They say she twice tried to close his account before a bank employee contacted the victim's son, who held power of attorney.
In Oklahoma, it is often considered a more heinous criminal offense to victimize a particularly vulnerable person. Children, the disabled, and the elderly are among the groups of people the state considers to be in need of additional safeguards. When a person commits a crime against a member of one of these groups, the penalties are often more severe than if the same crime were committed against an able-bodied adult of sound mind.
Assault and battery, for example, is punishable in most cases by 90 days in jail and a fine of up to $1,000. If assault and battery is committed by "a person of robust health or strength" against a person who is "aged, decrepit, or incapacitated," it is considered aggravated assault and battery, which is a felony punishable by a maximum of five years in prison. If the victim is a child, however, the assault is considered child abuse--a felony punishable by a maximum of life in prison.

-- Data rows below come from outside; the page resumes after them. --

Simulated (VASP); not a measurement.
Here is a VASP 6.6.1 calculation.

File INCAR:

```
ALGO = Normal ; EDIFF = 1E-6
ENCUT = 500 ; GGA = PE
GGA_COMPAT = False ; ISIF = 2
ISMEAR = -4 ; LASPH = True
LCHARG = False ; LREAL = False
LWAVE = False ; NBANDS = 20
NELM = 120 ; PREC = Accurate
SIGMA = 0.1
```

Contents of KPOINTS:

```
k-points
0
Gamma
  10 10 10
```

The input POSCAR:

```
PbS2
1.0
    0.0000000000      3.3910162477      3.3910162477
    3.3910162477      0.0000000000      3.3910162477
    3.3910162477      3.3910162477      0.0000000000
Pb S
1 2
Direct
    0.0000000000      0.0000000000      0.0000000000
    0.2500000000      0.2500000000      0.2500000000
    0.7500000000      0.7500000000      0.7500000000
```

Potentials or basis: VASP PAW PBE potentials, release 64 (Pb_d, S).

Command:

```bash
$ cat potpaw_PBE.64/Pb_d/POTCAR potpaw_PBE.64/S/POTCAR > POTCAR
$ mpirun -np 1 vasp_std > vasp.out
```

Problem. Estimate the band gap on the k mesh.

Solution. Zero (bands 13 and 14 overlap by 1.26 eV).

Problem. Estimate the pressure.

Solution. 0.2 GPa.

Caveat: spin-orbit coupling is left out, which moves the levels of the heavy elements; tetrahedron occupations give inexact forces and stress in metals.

Financial exploitation of an elderly adult is similar in holding harsher penalties than typical fraud charges. Fraud, embezzlement, and other theft crimes are often prosecuted and penalized according to the value of the stolen property. In general, fraud that involves $500 or less is a misdemeanor punishable by a maximum of one year in jail; fraud in excess of $500 is a felony punishable a maximum of 10 years in prison.
While fraud can be a misdemeanor, under 21 O.S. § 843.4, financial exploitation of the elderly (defined as anyone aged 62 or older) is a felony. If the value of the assets are less than $100,000 the maximum penalty is 10 years in prison, but if the assets are valued at greater than $100,000, financial exploitation of an elderly person is punishable by 15 years in prison.